Professor Scanlan's OpenLab Course Site

Film-lit #1: Yellow Wallpaper/Owl Creek

SHANNA MOHAN 2/18/2021

For what both works are, as is, emphasizes mindset and the mental space of who the reader is following.

In “The Yellow Wallpaper”, I think the time isn’t important. It’s meant to show it’s fading away, just like the woman’s sanity. It was meant to be spending a summer in this big house, colonial type of house, pretty isolated being away from the village. Everything is kept neat like the outdoor space/garden. I think this, the description of the house, shows an accurate representation of the story that is about to unfold about this lonely lady, that is slowly questioning her wellbeing. The house is alone, has barred windows, paint stripping off the walls and this dull yet irritating pattern on walls. I think this all can be applicable in describing the protagonist. She’s so horrendously offended by the “artistic sin” that’s being showcased throughout the house. This exact thing, deeply affects her. Just in the way she describes it, the words she uses “suicide”, “destory themselves”, “provoke”, and “repellent/revolting”, she so strongly says she would hate it if she spends more time in the house. But she becomes more alone in the house, days passing, struggling to reach her own goal of writing and the room, the house as an environment is depressing her. Which makes sense, I think your surroundings are a really important factor into someone’s mental state. As a theme, I think it hits on mental health, being a woman, what seems like a failing partner/draining relationship where she’s unable to be honest and feels almost in debt that her significant other is doing so much for her.
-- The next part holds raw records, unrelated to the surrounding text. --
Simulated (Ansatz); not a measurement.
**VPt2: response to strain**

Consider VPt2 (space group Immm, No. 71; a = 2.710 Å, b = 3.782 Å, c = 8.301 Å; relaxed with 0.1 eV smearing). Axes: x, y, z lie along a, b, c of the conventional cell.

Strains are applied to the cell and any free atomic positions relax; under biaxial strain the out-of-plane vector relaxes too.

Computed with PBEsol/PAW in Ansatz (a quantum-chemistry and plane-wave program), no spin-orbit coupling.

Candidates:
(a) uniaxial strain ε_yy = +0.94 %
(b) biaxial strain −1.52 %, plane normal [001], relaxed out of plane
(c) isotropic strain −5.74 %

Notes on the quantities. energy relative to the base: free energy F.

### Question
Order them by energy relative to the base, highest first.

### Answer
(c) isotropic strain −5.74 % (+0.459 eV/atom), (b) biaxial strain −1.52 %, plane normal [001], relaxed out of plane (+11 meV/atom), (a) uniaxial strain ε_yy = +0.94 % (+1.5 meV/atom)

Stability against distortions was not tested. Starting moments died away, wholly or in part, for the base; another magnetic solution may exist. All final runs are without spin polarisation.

In “An occurrence at owl creek”, I’m split between the focus of this short story so far from it being about the timing, and it being about this man who is observing his surroundings before he himself has to die. On the other hand, time of being alive is having it’s spotlight. I think once there’s a conversation about death, passing, after life, moments living up to one’s unlikely demise, then there is some importance about time. There is a description that adds to this “what he heard was the ticking of his watch”. Of course seeing people being hung, avail dropped on them, seeing death in people’s eyes will affect this character. It sounds like he’s well aware and maybe beyond a state of shock and empathy. There’s death all around, soldiers for wartime, slaves. Pain adding to this growing acknowledgement of death, and I think hyperfocusing on that only deteriorates one’s mental state. I think this shows a lot about war, the historical significance, even god. When he’s running, he’s basically praying that he gets out of this. There’s this imagery of his beautiful wife with feminene garments and then the reader is suddenly hit over the head with Farquhar’s death, laying broken and bruised.

 

1 Comment

  1. Professor Sean Scanlan

    Shanna,
    Thanks for this great first post. It displays good writing and fine insights into the setting of each story. I think the narrator revealed the bridge setting and Peyton’s mindset in an interesting way.